My wife, universalised and de-particularised
My wife weighs in on why we moderns obsessively perform our identities
Over at Ab Intitio Ad Finem, my unique wife argues that the phenomenon of performative individuality is an understandable response to the de-particularising forces of modern society, and in particular the modern economy:
By participating in the modern labour market, I sell my labour as a function I perform which could in principle be performed by anyone else. In this respect and in every other respect in which I am subjected to the statistical and bureaucratic analysis of the nation state and its institutions, I am universalised and de-particularised. […] De-particularisation threatens to erase personhood. If I am in all respects functionally interchangeable with anyone else, what is left that is peculiarly me? In such a social context, of course we yearn for individuation, for a unique identity which is recognisable not only to ourselves but also to others.
Particularity and Individuality
The phenomenon of de-particularisation goes some way to explaining why I have found the rhetoric of "finding your identity in Christ", which has been heard frequently enough from evangelical pulpits in the last decade or so, to fall flat: It doesn't quite re-particularise me. Isn't everyone's identity is in Christ? (Or at least, oughtn't they to be?) How is finding my identity in Christ anything more than a pious way to de-particularise me? How am I different to anyone else in Christ?
The letter to the Ephesians is packed tightly with "in Christ" indicatives in its opening section. And yet, this positioning in Christ does not dismiss or blur out the particular relationships and situations of Christians; rather, these particularities are re-established and re-vitalised with the life of Christ. For example, children are taught to obey their parents in the Lord (Eph. 6:1).

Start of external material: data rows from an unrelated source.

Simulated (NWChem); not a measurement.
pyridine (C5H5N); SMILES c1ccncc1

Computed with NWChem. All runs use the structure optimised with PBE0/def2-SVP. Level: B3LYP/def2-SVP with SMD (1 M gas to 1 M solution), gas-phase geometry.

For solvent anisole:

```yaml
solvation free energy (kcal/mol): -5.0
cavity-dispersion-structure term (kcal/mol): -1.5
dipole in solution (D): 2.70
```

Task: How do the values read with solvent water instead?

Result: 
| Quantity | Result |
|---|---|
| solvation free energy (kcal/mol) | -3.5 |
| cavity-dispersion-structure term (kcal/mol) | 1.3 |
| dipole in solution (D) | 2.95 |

It is not as though we have an epidemic of people in pews who are wedded to their particular earthly identities but struggle to relate them to Christ and his kingdom. As far as I can tell, the major problem is that for most modern people, any earthly identities (other than highly de-particularised ones) are very thin on the ground. Following Jemimah, the various other identities that demand so much attention in our modern situation are drummed up precisely in response to the dysfunctional nature of that situation.
To the extent that these particular identities are necessary for individual humans not to go insane (and I believe they are), it is necessary that appeals to identity in Christ do not function merely to distract people from the real problem of de-particularisation, but in some way to heal it.